Following Participants A and B, I aim to be a compassionate listener, meeting students where they are and suppling information. McGill and Joslin (2021) stress understanding stages of student identity development, their diverse personal circumstances and the importance of making information available and connecting students with expert advice and community networks. I aim to be better informed about available services within and outside UAL, while newly understanding that queer students may see me as a point of contact in the absence of other information, networks or mentors.
Following Participant B’s practical interventions, the recent removal of UAL guidance and the lack of LGBTQ+ student group, I aim to establish and circulate a bank of resources within departments and possibly through the LGBTQ+ staff network. Relevant information about LGBTQ+ sexual/gender identities and wellbeing could also be made available in libraries. I will add queer texts to course reading lists and suggest new acquisitions to the library.
I will continue to include queer lecture content. This corresponds with advice that ‘LGBTQ+ students deserve to see LGBTQ+ people, our families and our histories represented throughout their education’ (Kelly, 2021). This indicates the value of my potentially contributing to LGBTQ+ History Month (UAL: LGBTQ+ History Month). I won’t follow Participant C’s way of centring tutor identity, but following Participant B, I will highlight pronoun use and like Participant A, consider discrete signalling that positions me as approachable.

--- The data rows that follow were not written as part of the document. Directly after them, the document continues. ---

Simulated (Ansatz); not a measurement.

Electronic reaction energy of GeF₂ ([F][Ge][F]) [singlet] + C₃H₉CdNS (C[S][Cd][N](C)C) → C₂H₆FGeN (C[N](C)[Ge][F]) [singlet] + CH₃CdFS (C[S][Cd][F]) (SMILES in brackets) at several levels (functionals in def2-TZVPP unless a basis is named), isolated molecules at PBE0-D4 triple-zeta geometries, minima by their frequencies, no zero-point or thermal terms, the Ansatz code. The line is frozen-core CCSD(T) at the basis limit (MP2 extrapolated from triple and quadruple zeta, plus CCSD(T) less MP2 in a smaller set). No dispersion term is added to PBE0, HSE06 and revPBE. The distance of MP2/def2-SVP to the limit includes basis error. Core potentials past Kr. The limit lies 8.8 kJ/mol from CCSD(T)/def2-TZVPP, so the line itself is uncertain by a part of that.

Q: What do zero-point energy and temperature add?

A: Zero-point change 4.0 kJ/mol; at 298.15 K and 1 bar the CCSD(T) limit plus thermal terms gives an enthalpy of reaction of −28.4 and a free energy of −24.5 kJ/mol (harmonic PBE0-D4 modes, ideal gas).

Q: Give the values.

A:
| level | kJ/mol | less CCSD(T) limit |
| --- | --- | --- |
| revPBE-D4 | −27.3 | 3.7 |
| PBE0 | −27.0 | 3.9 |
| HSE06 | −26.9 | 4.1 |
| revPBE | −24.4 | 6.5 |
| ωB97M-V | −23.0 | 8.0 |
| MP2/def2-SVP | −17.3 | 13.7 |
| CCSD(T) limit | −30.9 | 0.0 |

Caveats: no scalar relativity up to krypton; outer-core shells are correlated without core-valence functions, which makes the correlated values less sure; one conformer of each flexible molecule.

My ARP has impressed upon me the importance of understanding the specific challenges associated with different identities in the LGBTQ+ spectrum in relation to shifts in culture and law, notably the particular discrimination of trans and gender non-conforming people. I aim to include a greater and more consistent spread of identities and intersectional discussion in course materials. I also aim to decentre cisgendered heteronormativity, highlighting pervasive heterosexual cisgendered assumptions to students and staff.
Participants B and C prompted reflection on the/my privilege of purported identity stability and its social recognition, considering the potential effects/affects of identity flux for staff and students. I was reminded that queer identities might not be visible, making me alive to unexpected needs from unexpected students. This also points to the nature of queer subjectivity, the closet, the open secret and ‘passing’ (Kosofsky Sedgewick, 1994 [1990]). Unlike my participants, my cohorts are not predominantly queer, but I have seen student interest in exploring queer topics. Without making assumptions about their identities, I aim to prompt critical and ethical student reflection.
I will consider circulating findings in the LGBTQ+ staff network as a form of ethical reciprocity, the project ‘giving back’ (Tubaro, 2021). Dissemination is an ethical issue, but participants would be newly contacted and given advanced access to documents before circulation, which would be within a supportive network. I will consider communicating my findings in an academic journal article and/or conference paper. This would maximise the impact of my ARP and add to my portfolio of expertise. However, as an HPL, this is an additional burden characteristic of a neoliberal system in which I feel the pressure to produce academic research which benefits the institution, in what has been termed ‘mission creep’ (Henderson, 2009), while also experiencing employment precarity (Rogler, 2019). To address the lack of sufficient attention to LGBTQ+ identities in PgCcert content, I will offer feedback to influence its future direction in course reapproval.
Bibliography
Henderson, B. B. (2009) ‘Mission creep and teaching at the master’s university’, College Teaching, 57(4) pp. 185-187
Kelly, N. (2021) Foreword. UCAS-Stonewall: Next Steps: What is the experience of LGBT+ students in education?. Accessed 17th Dec 2025 at: <https://www.ucas.com/data-and-analysis/undergraduate-statistics-and-reports/ucas-reports/next-steps-ucas-report-lgbt-students>
Kosofsky Sedgwick, E. (1994 [1990]) Epistemology of the closet. London: Penguin.
McGill, C. M. and Joslin, J. E. (2021) Advising lesbian, gay, bisexual, transgender and queer college students. Sterling: Stylus Publishing
Rogler, C. R. (2019) ‘Insatiable greed: performance pressure and precarity in the neoliberalised university’, Social Anthropology: Special Issue on Politics of Precarity: Neoliberal Academia Under Austerity Measures and Authoritarian Threat, 27 pp. 1-117
Tubaro, P. (2021) Whose results are these anyway? Reciprocity and the ethics of “giving back” after social network research, Social Networks, 67, pp. 65-73.